The oldest and most famous Jagannātha deity is in the city of Puri, in Orissa, India (the city is known to many as Jagannātha puri after the Jagannath Temple) where each year the famous Ratha Jātrā festival takes place. Jagannātha is worshipped by Hindus all over World. The Jagannātha Temple in Puri is regarded as one of the four most sacred Hindu pilgrimage places in World.
Simhadeba (1987 : p. 317) affirms that the first record of Jagannatha in literature is by the Mahasiddha Indrabhuti, the Vajrayana adept of Buddhadharma, in his famed work, the Jnana Siddhi :
- "N. K. Sahu emphasises Indrabhuti, the Raja of Sambhal (Sambalpur), who has been assigned to have ruled during the dark period of the history of western Orissa by the author to have been the propounder of Vajrayana Buddhism. He was the first Siddha to identify Buddha with Jagannath and he was the worshipper of Jagannatha whom he prays at several places of his famous work Jnana Siddhi. In Sanskrit literature Jagannath as a deity is unknown before Jnana Siddhi, Jagannath mentioned in the Shantiparva of the Mahabharata of Bangabasi edition and even in early publication of Bangabasi edition is an interpolation as this is not found in the Poona edition of Kumbakonam edition ...".
There are two interesting stories associated with this deity. First is the story of how Krishna appeared to a great devotee of the lord, King Indradyumna and ordered him to carve a deity from a log he would find washed up on the sea shore of Puri. He searched for a carpenter to make the deities. King Indradyumna found a mysterious old Brahmin carpenter who appeared and took the responsibility and took a few days to accomplish that. Surprisingly the carpenter insisted that he would not be disturbed while he was carving the deity and started working behind a closed door. Everyone including the King and his Queen were very much anxious and came every day to the closed door and there was sound of working. After 21 days of waiting anxiously outside his room, but after some time, all sound stopped. The impatient Indradyumna's Queen worried what had happened and assuming the worst, opened the doors - only to find the deity half-finished and the carpenter vanished. The mysterious carpenter was none other than Vishvakarma, the heavenly architect. The king was distraught as the deity had no arms and legs. Utterly repentant that he had interrupted the carving, the king was only pacified when the muni (sage) called Narada appeared and explained that the form the king now sees is a legitimate form of the supreme personality of godhead. The second story here was narrated to further explain and remove any doubts and confusion.
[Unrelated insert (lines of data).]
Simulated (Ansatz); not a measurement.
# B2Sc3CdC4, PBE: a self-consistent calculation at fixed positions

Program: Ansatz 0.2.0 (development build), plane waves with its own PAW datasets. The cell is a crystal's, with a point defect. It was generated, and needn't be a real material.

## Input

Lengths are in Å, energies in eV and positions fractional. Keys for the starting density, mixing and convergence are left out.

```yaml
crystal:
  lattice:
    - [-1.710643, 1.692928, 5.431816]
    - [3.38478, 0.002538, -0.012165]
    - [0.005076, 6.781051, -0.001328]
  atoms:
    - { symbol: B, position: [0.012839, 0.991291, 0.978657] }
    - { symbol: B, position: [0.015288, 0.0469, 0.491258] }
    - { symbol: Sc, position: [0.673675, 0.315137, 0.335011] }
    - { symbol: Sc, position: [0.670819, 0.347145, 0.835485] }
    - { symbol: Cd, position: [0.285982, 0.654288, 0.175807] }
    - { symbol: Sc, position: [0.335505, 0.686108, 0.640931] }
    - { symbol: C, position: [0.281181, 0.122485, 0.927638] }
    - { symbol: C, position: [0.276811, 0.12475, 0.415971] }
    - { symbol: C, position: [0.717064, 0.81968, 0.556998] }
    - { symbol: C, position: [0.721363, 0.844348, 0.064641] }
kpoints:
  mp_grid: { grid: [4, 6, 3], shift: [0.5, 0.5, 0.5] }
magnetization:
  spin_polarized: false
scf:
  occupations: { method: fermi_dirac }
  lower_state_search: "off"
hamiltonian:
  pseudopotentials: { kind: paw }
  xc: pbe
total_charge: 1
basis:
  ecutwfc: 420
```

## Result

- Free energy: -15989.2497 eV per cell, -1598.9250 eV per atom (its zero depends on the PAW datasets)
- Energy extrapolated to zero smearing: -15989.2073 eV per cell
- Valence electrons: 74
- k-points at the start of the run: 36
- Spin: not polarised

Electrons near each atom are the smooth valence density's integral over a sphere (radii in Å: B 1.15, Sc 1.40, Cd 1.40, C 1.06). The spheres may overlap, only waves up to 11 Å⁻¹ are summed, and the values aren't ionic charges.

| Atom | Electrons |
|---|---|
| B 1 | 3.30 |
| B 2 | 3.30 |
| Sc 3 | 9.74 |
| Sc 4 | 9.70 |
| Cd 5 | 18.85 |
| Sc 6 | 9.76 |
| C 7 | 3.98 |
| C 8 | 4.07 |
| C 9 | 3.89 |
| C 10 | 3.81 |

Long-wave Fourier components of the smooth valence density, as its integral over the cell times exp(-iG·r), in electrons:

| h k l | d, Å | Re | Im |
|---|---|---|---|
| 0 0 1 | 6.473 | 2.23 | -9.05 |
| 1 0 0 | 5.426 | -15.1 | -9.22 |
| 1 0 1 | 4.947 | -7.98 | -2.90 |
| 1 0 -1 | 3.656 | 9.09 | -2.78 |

The second reason for Lord Jagannath's appearance is the story of how Krishna was eavesdropping on the gopis as they spoke amongst themselves of His pastimes, and how much they loved him. Sister Subhadra was instructed to keep watch and ensure Krishna wasn't nearby while the gopis spoke of Krishna. But after a while Subhadra was so overwhelmed by the gopis' devotion and their stories that she became completely engrossed in listening. She didn't see the brothers Krishna and Balarama approaching. As the brothers listened their hairs stood on end, their arms retracted, their eyes grew larger and larger, and they smiled broadly in ecstasy. That is why Jagannath, Balarama and Subhadra look like they do.
This form is worshiped by Vaishnavas as the abstract form of Krishna. The deities - Jagannath, Balabhadra (Balarama) and Subhadra (Krishna's sister) are usually worshipped in the temple, but once in every Ashadha Masa, shukla paksha dvitiya,with the star pushya in asterism, (Rainy Season, usually June or July), they are brought out onto the main high street of Puri and travel (3 km) to the Mausimaa (Gundicha) Temple, allowing the public to have Darshan (holy view) of the deities as they pass. This festival is known as Ratha Yatra. The Rath carts themselves are huge wooden structures built new every year and are pulled by the millions of pilgrims who turn up for the event from all parts of the Globe. The festival commemorates Krishna's return to His home in Vrindavan after a long period of separation from the people there.